Jane Fonda, one of five honorees at NATPE’s 15th Brandon Tartikoff Legacy Awards, has a take on television that may surprise longtime fans of her film career: “If you have something important to say, television is where to go.”
The actress delivered the line after Netflix content chief Ted Sarandos presented her with the award, a nod to the streaming giant’s support of Grace & Frankie and her re-teaming with Robert Redford, Our Souls at Night.
Fonda told Sarandos, “I would not be getting this award if you hadn’t given me a life in television.” She recalled an era in the mid-20th century when studios feared the emergence of TV. “TV did make movies change,” she said. But now, with the influx of top-tier writers and talent, “If you have something important to say, television is where to go.”
Brandon Tartikoff Legacy Lives On Through NATPE Award Winners
Sarandos gushed, “One of the great honors of my life is to be here tonight and be with my friend, Jane Fonda. My brave hero.” When he listed The Electric Horseman as his favorite Fonda film, TV monitors in the ballroom captured her mouth open and eyes wide.
Along with Fonda, the awards went to actor Tom Selleck, producer Greg Berlanti, TNT and TBS chief Kevin Reilly and Cesar Conde, chairman of the NBCUniversal International Group and NBCUniversal Television Enterprises. The 90-minute program, which is not televised or streamed, featured speeches that struck heartfelt notes and went longer than any Emmy acceptance would.
Selleck ruminated on his long career and his approach to the craft of acting, deadpanning with a face so straight the joke was barely perceptible, “Forgive me if we’re here a couple of hours. I believe I deserve this.”
He recalled his work on Magnum, P.I., his first full-blown show business job, as a bit strenuous at first as he experimented constantly. Eventually, he realized, “The audience doesn’t want to see the work. It should, in fact, look easy.”
Conde, who has led NBCUniversal’s Hispanic efforts to a turnaround in the ratings, noted that even with an explosion of entertainment choices, “Spanish is still the No. 1 choice in Hispanic media. Hispanics are tech-savvy and multi-platform. Television continues to be incredibly important to this audience. To them, television is more than entertainment, more than aspiration. It’s a lifeline to information and a reflection of who they are.”
Berlanti, who has 11 shows on the air and has become a hugely valuable asset for Warner Bros., gave a playful shoutout to Selleck during his otherwise stirringly sincere remarks. He thanked Tartikoff, the legendary NBC programming czar, for filling the NBC schedule with so many influential shows. Then he addressed Selleck: “As a closeted gay kid growing up in the ’80s, I would like to thank you for popularizing men wearing short shorts.”
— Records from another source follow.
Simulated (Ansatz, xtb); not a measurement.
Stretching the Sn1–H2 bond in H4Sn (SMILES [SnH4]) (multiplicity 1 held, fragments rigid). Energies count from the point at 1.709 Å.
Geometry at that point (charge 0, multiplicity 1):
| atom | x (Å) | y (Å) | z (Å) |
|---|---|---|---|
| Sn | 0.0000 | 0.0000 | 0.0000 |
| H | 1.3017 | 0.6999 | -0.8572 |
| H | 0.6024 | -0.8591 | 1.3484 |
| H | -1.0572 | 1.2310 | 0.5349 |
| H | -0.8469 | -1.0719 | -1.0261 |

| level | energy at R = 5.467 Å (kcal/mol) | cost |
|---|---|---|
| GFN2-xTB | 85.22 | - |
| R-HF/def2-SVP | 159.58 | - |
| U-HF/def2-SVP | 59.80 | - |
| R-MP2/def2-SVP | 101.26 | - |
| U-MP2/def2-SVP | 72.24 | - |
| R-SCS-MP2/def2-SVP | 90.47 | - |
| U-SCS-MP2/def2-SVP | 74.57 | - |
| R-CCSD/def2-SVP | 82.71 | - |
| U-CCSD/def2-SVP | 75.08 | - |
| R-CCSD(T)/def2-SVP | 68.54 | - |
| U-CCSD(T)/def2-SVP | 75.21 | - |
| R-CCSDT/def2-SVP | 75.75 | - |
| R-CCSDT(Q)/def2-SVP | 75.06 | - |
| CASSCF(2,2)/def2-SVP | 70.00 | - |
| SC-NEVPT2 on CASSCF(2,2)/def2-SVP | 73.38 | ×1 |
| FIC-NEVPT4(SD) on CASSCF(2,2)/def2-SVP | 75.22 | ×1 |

Tartikoff died in 1997, the year Berlanti started working in television. In that spirit of ships passing, he quoted an anecdote from when Franklin D. Roosevelt’s casket was being saluted by two men as it was rolled through Warm Springs, Ga. When one of them collapsed in grief, the other asked, “What’s wrong? Did you know the president?” And the grief-stricken man answered, “‘No. But he knew me.’ I felt that way about Brandon Tartikoff.”
Reilly hit several heartwarming notes as well. His speech hit a high note, at least for industry sorts, when he aimed yet more darts at NBC, where he had worked first as a young exec under Tartikoff and then as president in the 2000s, presiding over its swan dive from the top of the ratings.
The Turner exec remembered taking a moment on his first day back at the network to fully take stock of the fact that he was sitting in Tartikoff’s former office. “And then I went out the side door,” he murmured, “as I had watched Brandon do so many times before, and I walked right off that cliff, through Mr. Toad’s Wild Ride down to the bottom of a shit-heap, which became one of the great learning experiences of my life and one that I was happy to leave in the rear-view mirror. It was about as much fun as a shit-heap can be. And I learned that sometimes you shouldn’t make a major career decision completely from the heart.”